Aboriginal Court Day (also known as the Nunga Court or the Aboriginal Sentencing Court) is available from the Port Adelaide, Murray Bridge, Port Augusta, Mt Gambier, Pt Lincoln and Ceduna Magistrates Courts.
Sentencing procedures are less formal when facilitated through a sentencing conference. All participants (including the Magistrate) sit on the same level. Victims, family and community members are encouraged to attend the court and to participate in the sentencing conference. Community elders and Aboriginal Justice Officers provide the Magistrate with advice on relevant cultural and community issues. The Aboriginal Justice Officer provides guidance and support to defendants, their families and the community on court process and outcomes (including reminders of pending court days and times, and assistance in understanding bail and bond conditions). In addition, the Aboriginal Justice Officer provides cultural awareness education to members of the judiciary and court staff, and education to Aboriginal communities about the legal system.

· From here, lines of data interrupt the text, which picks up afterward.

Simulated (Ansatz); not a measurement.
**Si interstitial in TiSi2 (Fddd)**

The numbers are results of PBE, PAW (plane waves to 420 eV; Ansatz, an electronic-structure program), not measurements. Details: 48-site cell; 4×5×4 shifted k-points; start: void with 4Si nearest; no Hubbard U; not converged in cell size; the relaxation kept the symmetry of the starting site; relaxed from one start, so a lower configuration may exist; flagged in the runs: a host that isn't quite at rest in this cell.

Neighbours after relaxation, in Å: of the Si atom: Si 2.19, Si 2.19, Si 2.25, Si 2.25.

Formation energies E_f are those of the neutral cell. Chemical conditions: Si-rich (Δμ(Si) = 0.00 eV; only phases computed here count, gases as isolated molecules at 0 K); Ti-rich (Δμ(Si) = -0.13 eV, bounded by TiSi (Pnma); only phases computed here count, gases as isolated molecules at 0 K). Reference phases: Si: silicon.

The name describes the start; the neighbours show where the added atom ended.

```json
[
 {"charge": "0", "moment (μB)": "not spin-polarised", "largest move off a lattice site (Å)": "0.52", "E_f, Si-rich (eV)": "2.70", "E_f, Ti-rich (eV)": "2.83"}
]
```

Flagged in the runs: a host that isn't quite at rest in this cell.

The Criminal Law (Sentencing) Act 1988 (SA) was amended in 2005 to provide legislative support to the practice and procedure adopted by the Magistrates Courts facilitating Aboriginal Court Day. Section 9C provides for the sentencing of an Aboriginal defendant in a less formal manner by way of a sentencing conference, and empowers the sentencing court to take into consideration any views expressed at the conference [see s 9C(1)]. Any court of criminal jurisdiction may convene a sentencing conference in accordance with section 9C when sentencing an Aboriginal defendant, where the defendant consents to the process. For example, the Supreme Court has conducted sentencing conferences to sentence Aboriginal defendants [see R v Wanganeen (2010) 108 SASR 463;  SASC 237 at paras 3, 4 and 17].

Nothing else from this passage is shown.